Anthony Circosta, a decorated Iraq War veteran from Agawam, needed a gun permit in Massachusetts to get a promotion at his security guard job and to pursue a possible career as a police officer. But first he needed to have his record cleared of a childhood felony - shooting a classmate in the shoulder with a BB gun when he was 13.
The Massachusetts clemency board investigated Circosta's case and twice recommended pardoning him. But then-Governor Mitt Romney refused, preserving a record of rejecting every clemency request that crossed his desk.
Romney's position was certainly draconian, and I think he should have at least bothered examining the requests for pardons on a case-by-case basis rather than just ignoring every one of them to keep a perfect record of ignoring them.
However, if I were Huckabee, the last thing I'd want to do is bring up my record of pardoning people.
New sources, including an advisor to Gov. Mike Huckabee, have told the Arkansas Times that Huckabee and a senior member of his staff exerted behind-the-scenes influence to bring about the parole of rapist Wayne Dumond, who Missouri authorities say raped and killed a woman there shortly after his parole.
So yeah, it's true that Romney could have been a little more lenient in handing out pardons. Then again, Romney never pardoned known murderers, and didn't order the release of someone who would murder again.

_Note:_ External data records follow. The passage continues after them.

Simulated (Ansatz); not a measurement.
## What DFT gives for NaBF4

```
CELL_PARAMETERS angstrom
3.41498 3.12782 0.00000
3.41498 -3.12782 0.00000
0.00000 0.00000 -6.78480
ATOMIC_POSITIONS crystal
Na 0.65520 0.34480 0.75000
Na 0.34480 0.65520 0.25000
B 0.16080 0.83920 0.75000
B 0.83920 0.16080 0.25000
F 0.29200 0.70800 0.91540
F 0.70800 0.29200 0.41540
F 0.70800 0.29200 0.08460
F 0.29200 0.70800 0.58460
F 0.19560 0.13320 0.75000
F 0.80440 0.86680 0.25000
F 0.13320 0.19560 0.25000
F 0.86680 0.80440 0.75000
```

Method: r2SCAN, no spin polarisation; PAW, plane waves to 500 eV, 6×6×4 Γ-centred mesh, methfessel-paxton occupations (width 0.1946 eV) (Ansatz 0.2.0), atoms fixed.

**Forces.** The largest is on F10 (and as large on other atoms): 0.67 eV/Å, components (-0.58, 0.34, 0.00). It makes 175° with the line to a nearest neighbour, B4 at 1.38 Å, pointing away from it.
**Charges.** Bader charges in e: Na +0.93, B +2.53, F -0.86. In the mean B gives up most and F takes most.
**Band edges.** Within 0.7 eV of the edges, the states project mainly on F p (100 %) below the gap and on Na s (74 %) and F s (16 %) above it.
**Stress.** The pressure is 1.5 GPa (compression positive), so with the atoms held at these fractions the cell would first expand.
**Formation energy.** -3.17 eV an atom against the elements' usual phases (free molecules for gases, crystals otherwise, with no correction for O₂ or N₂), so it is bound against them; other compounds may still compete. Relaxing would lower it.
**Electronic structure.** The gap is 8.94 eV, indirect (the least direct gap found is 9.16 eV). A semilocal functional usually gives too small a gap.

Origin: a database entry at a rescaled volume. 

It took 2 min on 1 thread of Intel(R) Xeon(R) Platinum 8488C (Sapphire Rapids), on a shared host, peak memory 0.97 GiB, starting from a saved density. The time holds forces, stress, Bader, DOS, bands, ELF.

Also, this is rather unrelated to the above point, but I found this passage in the Boston Globe article rather bizarre:
But Huckabee talks about the power of rehabilitation, and told an Iowa voter this week who asked about his pardons, "I do believe that you don't just keep punishing people forever."
Really? 'Cause isn't that exactly what your god says he'll do? So if you don't believe one should do that, then why are you a freaking minister?